Business continuity scenarios
In this chapter we describe some business continuity scenarios.
5.1 Business continuity scenarios for IBM i full system with HyperSwap
In this chapter, we describe business continuity solutions with Storwize HyperSwap and full system IBM i.
5.1.1 Outage of Storwize IO group on Site 1
To trigger the outage of the I/O group on Site 1, we enter a Service state for both Storwize Node 1 and Node 2.
At the outage, the I/O rate automatically transfers to Node 3 and Node 4 at Site 2. The IBM i workload keeps running, and there are no relevant messages in IBM i message queues.
IBM i LUNs now have the path status as follows:
8 failed paths: The paths from Node 1 and Node 2.

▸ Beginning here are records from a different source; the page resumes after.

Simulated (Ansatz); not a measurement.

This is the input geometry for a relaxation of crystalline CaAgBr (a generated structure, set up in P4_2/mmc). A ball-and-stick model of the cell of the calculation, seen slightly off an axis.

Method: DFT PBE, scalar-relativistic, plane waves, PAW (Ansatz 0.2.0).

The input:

4 active paths and 4 passive paths: The paths from Node 3 and Node 4. Active paths are the paths through the preferred node of a LUN, and the passive paths are through the non-preferred node of the LUN.
To end the outage of the I/O group at Site 1, we exit the service state of both nodes at Site 1. The IBM i I/O rate automatically transfers to Node 1 and Node 2, the IBM i workload keeps running, and there are no relevant messages in IBM i message queues. After failback, the status of IBM i paths is the same as initially: 4 active and 16 passive paths.
I/O rate on nodes during the outage is shown on the IBM Spectrum Control™ graph in Figure 5-1.
Figure 5-1 Test: I/O group on Site 1 fails
The IBM i paths during the outage are shown in Figure 5-2. Each DMPxxx resource represents one path to the LUN. Note that now different DMPxxx resources are active than before the outage. This means that different paths are used for the I/O rate.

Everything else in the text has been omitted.